Bright Spots: Building a Network of Change in Honduras

August 7, 2018

Rare is connecting its Fish Forever approach to the Mesoamerican Reef, where we will support locally-led initiatives to protect the reef system, improve livelihoods for fishers and their communities, and catalyze grassroots efforts from across the region into a movement of community-based, sustainable fisheries management. Rare partnered with the Summit Foundation to identify and share “Bright Spots,” stories of the local leaders and their communities whose inspiring efforts to change community behavior offer real hope for this global biodiversity hotspot and the people that depend on it.

 

 

Each Honduran coastal community holds a special piece of the Mesoamerican Reef, says Spurgeon Miller, the mayor of Guanaja, Honduras, a community in the Bay Islands off the country’s Caribbean coast. Trujillo has one of the largest species of sea star, and in Utila, you’ll find the whale sharks. The creatures, the ecosystems, the people, and the fishing livelihoods of each coastal community are linked, to one another and to those of communities in Mexico, Guatemala and Belize, which join with Honduras to form the wider reef system. But their connection inflates their problems, including coastal overfishing: when members of one community move to fish unsustainably somewhere on the reef, another will feel the impact.

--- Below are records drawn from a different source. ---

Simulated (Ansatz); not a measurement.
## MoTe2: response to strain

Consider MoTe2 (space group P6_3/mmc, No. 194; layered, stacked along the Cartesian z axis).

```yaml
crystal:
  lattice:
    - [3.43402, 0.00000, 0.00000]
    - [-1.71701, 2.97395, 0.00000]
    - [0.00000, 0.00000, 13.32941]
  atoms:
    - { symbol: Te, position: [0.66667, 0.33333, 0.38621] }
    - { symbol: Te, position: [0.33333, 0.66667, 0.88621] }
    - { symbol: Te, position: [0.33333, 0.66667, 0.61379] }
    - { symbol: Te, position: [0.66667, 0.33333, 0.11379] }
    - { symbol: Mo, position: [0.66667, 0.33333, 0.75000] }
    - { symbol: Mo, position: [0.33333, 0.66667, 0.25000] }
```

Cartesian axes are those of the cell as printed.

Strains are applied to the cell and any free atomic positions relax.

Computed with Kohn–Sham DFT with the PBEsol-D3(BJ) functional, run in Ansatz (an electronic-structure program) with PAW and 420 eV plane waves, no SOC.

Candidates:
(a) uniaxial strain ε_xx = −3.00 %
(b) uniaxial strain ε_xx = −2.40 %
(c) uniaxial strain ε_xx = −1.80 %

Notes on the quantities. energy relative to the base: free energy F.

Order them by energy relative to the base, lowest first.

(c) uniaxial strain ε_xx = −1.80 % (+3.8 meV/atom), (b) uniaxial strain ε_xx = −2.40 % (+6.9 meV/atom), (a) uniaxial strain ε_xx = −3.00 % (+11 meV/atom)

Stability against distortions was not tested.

That’s why coastal communities need to work together to achieve sustainable fishing, says Miller. “We can do all the efforts we want in Guanaja, but if next door in Roatan, they’re overfishing or exploiting the natural resources, we’ll have very little impact on the whole system, because we’re part of the Mesoamerican Reef,” he says. “It’s important for all of the coastal parts of Honduras to put protected areas in.” As mayor of Guanaja, Spurgeon Miller has always believed in the power of teamwork to drive conservation.

When Miller became mayor of Guanaja, he found the area’s fisheries in bad condition. “There was no fish, no lobster, no conch,” he says. Fishers struggled. “They were going out and not catching enough to cover their expenses,” says Miller. “It was time to put in a plan to actually protect certain areas so they can reproduce.” Mayor Miller and a group of Guanaja fishers came together to create a protected area on their coast.

To Miller, fisheries management solutions like the protected area are only effective with insight and participation from local fishers. “The most important thing is to have a conversation with the local fishermen,” he says. “Don’t enforce a mechanism. Get with them and actually see what works, what doesn’t work, and then work with them together as a team. As a politician or a public figure, we’re not fishing every day, the local fisherman does. He can tell you exactly what areas need protecting, which one’s more vulnerable for overfishing, and which one we need to patrol more.”

 

The most important thing is to have a conversation with the local fishermen. Don’t enforce a mechanism. Get with them and actually see what works, what doesn’t work, and then work with them together as a team.” Spurgeon Miller, Mayor of Guanaja, Honduras

 

In March, Mayor Miller joined 15 other Honduran mayors in committing to establish a network of marine reserves on the Honduran coast. Their declaration is the first of its kind in the region. “We come back to the teamwork,” says Miller of the network approach. “All 16 mayors came together, we signed an agreement that we’ll start moving forward and putting in protected areas, working with the fishermen, having sustainable fisheries, and actually taking care of the environment.”

Teamwork can power change for coastal fishing in the Mesoamerican Reef, when solutions engage different local organizations, fisher associations, and governments — as well as the bold individuals driving conservation movements at local and national levels, like Mayor Miller and his fellow mayors in Honduras. Rare plans to work with the full range of stakeholders, sharing Miller’s ambition to catalyze conservation at scale. “It doesn’t work if you keep it just on this island,” he says of recent efforts in Guanaja. “Everything we do here on the island — is to duplicate it everywhere in the world.”